The Office for National Statistics have released their data and revealed that inflation rates are falling slowly and have reached the lowest level since November 2021 at 3.2%

What does this mean?

Inflation levels falling does not mean items will be significantly cheaper when you go into the shops, just that they are rising slower than before.

Prices in the supermarkets are driving this inflation drop.

Most items of food have had the rate of inflation fall between February to March with items such as, chocolate, biscuits and other bakery items falling the most. There have been smaller increases in bread and cereals too.

The price of meat, particularly pork leading the way is having a big contribution to the falling inflation which fell by 0.5% between February and March compared to 1.4% the year before for meat.
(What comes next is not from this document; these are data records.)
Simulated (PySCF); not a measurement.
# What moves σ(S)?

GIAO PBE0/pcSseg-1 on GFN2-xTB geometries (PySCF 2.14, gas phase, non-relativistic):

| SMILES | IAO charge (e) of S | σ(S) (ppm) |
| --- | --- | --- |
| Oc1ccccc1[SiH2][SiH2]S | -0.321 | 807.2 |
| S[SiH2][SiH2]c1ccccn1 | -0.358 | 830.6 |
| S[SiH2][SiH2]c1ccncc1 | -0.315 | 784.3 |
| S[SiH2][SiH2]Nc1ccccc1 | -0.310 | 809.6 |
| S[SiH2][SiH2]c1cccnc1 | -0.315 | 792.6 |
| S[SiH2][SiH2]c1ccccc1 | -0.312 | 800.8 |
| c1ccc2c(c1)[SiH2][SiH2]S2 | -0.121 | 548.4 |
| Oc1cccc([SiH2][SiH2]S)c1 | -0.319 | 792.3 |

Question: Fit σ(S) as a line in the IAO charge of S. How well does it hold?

Will the UK be better off?

With the rate of inflation slowing down this could put us on the right track towards meeting the Bank of England’s target of 2%. Once this target is met and stable, the Bank of England will be able to cut inflation rate from their current 5.25%. This has pushed the mortgage interest rate up and made borrowing money too expensive to many households.

As well as the rising prices of mortgages, the price of fuel has also been slowly increasing. So with decreasing inflation in some areas this doesn’t mean costs are being cut.

With the rate of inflation slowing just below the predicted 3.1% and the Bank of England’s hope to bring inflation down to 2% we can hope for more changes to come and prices to start rising more gradually.